Page MenuHomePhabricator

Error while importing xml dump
Closed, DeclinedPublicBUG REPORT

Description

While importing a xml dump via mwdumper I got an "incorrect string value" error. I tried changing default charset to utf8mb4 but it seemed to break even more things.

Clipboard01.png (586×641 px, 1 MB)

Event Timeline

ArielGlenn triaged this task as Medium priority.Dec 22 2016, 7:43 AM
ArielGlenn added a project: Dumps-Generation.

Can you give the command you were running with the exact arguments, and also a file containing the XML entry for the page causing the problem (and the xml namespace/header lines and footer lines so that it's a complete if tiny file)?

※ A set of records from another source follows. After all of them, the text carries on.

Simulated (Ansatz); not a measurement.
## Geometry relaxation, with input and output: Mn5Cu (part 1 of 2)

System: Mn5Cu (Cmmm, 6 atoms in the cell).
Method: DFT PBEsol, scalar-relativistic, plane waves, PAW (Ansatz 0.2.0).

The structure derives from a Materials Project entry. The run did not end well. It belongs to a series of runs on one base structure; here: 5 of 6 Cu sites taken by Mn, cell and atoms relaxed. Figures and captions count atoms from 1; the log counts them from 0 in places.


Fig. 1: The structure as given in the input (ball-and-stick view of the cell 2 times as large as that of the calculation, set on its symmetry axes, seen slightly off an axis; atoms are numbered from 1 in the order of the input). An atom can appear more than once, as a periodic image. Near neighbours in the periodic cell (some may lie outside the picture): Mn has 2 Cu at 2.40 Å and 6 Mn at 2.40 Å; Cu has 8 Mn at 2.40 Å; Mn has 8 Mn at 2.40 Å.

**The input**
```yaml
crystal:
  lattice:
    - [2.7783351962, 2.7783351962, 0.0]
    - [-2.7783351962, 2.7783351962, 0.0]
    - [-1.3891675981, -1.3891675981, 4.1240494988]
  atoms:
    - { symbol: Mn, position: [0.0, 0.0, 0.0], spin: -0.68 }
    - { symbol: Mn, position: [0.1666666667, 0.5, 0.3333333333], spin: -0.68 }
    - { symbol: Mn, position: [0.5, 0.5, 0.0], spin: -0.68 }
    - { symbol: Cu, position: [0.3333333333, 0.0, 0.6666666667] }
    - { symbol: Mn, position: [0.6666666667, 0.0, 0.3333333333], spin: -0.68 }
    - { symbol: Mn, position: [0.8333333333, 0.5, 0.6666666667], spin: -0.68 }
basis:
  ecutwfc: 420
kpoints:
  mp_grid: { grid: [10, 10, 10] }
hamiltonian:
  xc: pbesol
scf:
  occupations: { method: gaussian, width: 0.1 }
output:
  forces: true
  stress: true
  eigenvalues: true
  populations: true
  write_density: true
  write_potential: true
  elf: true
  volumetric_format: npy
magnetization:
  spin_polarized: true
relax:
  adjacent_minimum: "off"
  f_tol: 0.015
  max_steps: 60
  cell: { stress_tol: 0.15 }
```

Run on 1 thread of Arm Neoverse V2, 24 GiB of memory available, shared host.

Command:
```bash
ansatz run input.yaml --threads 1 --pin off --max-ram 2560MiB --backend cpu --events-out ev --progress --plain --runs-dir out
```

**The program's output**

I was importing latest it.wiki's xml pages' dump, namely itwiki-20161201-pages-meta-current.xml.bz2 (MD5 checked). I think you can more efficently look for the relevant line in dump than me, otherwise I'll try. It seems to encounter a https://chars.suikawiki.org/char/1050A char needing a fourth byte to be encoded. I've subscribed Ori since he seems to have already dealt with a similar issue in another context.

C:\Users\USERNAME\Desktop>java -classpath C:\Users\USERNAME\Desktop\mariadb-java-client-1.5.4.jar;C:\Users\USERNAME\Desktop\mwdumper.jar org.mediawiki.dumper.Dumper --output="mysql://127.0.0.1/DBNAME?user=USERNAME&password=PASSWORD" --format=sql:1.5 itwiki-20161201-pages-meta-current.xml.bz2

show variables like 'char%';

+--------------------------+---------------------------------+

Variable_nameValue

+--------------------------+---------------------------------+

character_set_clientutf8
character_set_connectionutf8
character_set_databaseutf8
character_set_filesystembinary
character_set_resultsutf8
character_set_serverutf8
character_set_systemutf8

[...]

You actually ran across https://chars.suikawiki.org/char/1D50A as far as I see. The page in question would be https://it.wikipedia.org/wiki/Discussioni_utente:%F0%9D%94%8A then.

As a workaround, you might want to just manually remove that from the dump or change the page title.

I'm still puzzled, it seems to be a true 4byte char trying to be insert in a column whose encoding is 3byte.

I eventually managed to fix it: WMF's install actually uses VARBINARY(255) instead of VACHAR(255) (as for mediawiki's default) for page_title column. An ALTER table 'page' CHANGE COLUMN 'page_title' 'page_title' VARBINARY(255) NOT NULL COLLATE 'binary'; did the trick. I'll go on testing around and I'll eventually change mediawiki.org's mwdumper guide.

Aklapper changed the subtype of this task from "Task" to "Bug Report".Feb 6 2022, 5:56 PM
hashar subscribed.

mwdumper is no more able to process dump generated since MediaWiki 1.31 (released in June 2018). The tool started in 2005 and is no more maintained, it is thus being archived, see T351228 for reference.